H-Quincy: Fair Scheduling for Hadoop Clusters

2013-09-14 16:49

H-Quincy implements the paper Quincy: Fair Scheduling for Distributed Computing Clusters on Hadoop, which improves the mapreduce scheduler by replacing the default queue-based one with a flow-based one. A min cost flow is calculated and updated to assign map tasks among the cluster, according to the size of the data split and the communication overhead in the cluster's hierarchy.


git clone https://github.com/puncsky/H-Quincy.git

You can either build from source code or user the JAR directly.

  • Build from Source Code. Replace your $HADOOP_HOME/src/mapred/org/apache/hadoop/mapred with files in src/. Enter $HADOOP_HOME and build with ant.
  • utilize the JAR directly. Replace your $HADOOP_HOME/hadoop-core-{version}.jar with hadoop-core-1.0.4-SNAPSHOT.jar

The Quincy paper is rather theoretical organized and involves a large number of mathematical details, which reasonably makes itself hard to understand. The following sections explains our implementation.

1. Architecture

Figure 1 displays an outline of our architecture. There exist three kinds of nodes and accordingly three levels of hierarchy in the cluster. Computing nodes are connected via a rack switch, and placed in the same rack. Rack switches are connected via a core switch. Core switches and rack switches do not undertake computing works but can still be presented in the Hadoop system as nodes.


Figure 1: A sample architecture with simplified preferred lists.

As we know, Hadoop takes a master/slave architecture, which includes a single master and multiple worker nodes. The master node in general consists of a JobTracker and a NameNode. The slave worker consist of a TaskTracker and a DataNode. Nevertheless, the master can also play the role of the slave at the same time. JobTracker assigns tasks to the TaskTrackers for execution, and then collects the result. NameNode manages the index for blocks of data storing in DataNodes among the Hadoop Distributed File System.

In our cluster, each computing node is both a TaskTracker and a DataNode, which means they are all slaves. And we select one of them as a master, which is both a JobTracker and a DataNode simultaneously. The master maintains the relationship with slaves through heartbeat, whose overhead is ignorable when compared to the data transfer or the execution of tasks.

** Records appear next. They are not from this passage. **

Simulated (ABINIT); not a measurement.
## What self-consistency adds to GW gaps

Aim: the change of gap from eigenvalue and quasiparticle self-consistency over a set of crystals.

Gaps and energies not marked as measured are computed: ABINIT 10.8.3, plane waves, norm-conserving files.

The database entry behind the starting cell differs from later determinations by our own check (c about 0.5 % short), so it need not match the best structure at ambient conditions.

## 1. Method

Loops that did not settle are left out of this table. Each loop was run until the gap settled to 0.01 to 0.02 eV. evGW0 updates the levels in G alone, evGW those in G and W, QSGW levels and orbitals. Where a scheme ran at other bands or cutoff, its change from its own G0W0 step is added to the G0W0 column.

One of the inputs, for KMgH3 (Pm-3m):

There may be many jobs sharing the cluster resources at the same time. When a job comes into the JobTracker's job queue, the JobTracker resorts the queue by the priority and the start time of these jobs. A job is composed of the map tasks and the reduce tasks. When the job comes out of the queue and starts to run, the JobTracker will analyze the input data's distribution over those TaskTrackers and initialize a list of preferred tasks for each TaskTracker, rack switch, and core switch, as shown in figure 1. A task will occur on the preferred list of some node if its data splits are stored in that node or in any of its child nodes. Then the JobTracker's scheduler matches tasks to the TaskTrackers and launch them to run the tasks on their own newly-assigned lists. At the same time, the JobTracker keeps collecting status information from TaskTrackers until all the tasks finish. If failure happens in the TaskTracker, the JobTracker will restart the task from that TaskTracker or enable a new TaskTracker to execute the task. The scheduler can kill a task on a TaskTracker with preemption if there is a more suitable arrangement.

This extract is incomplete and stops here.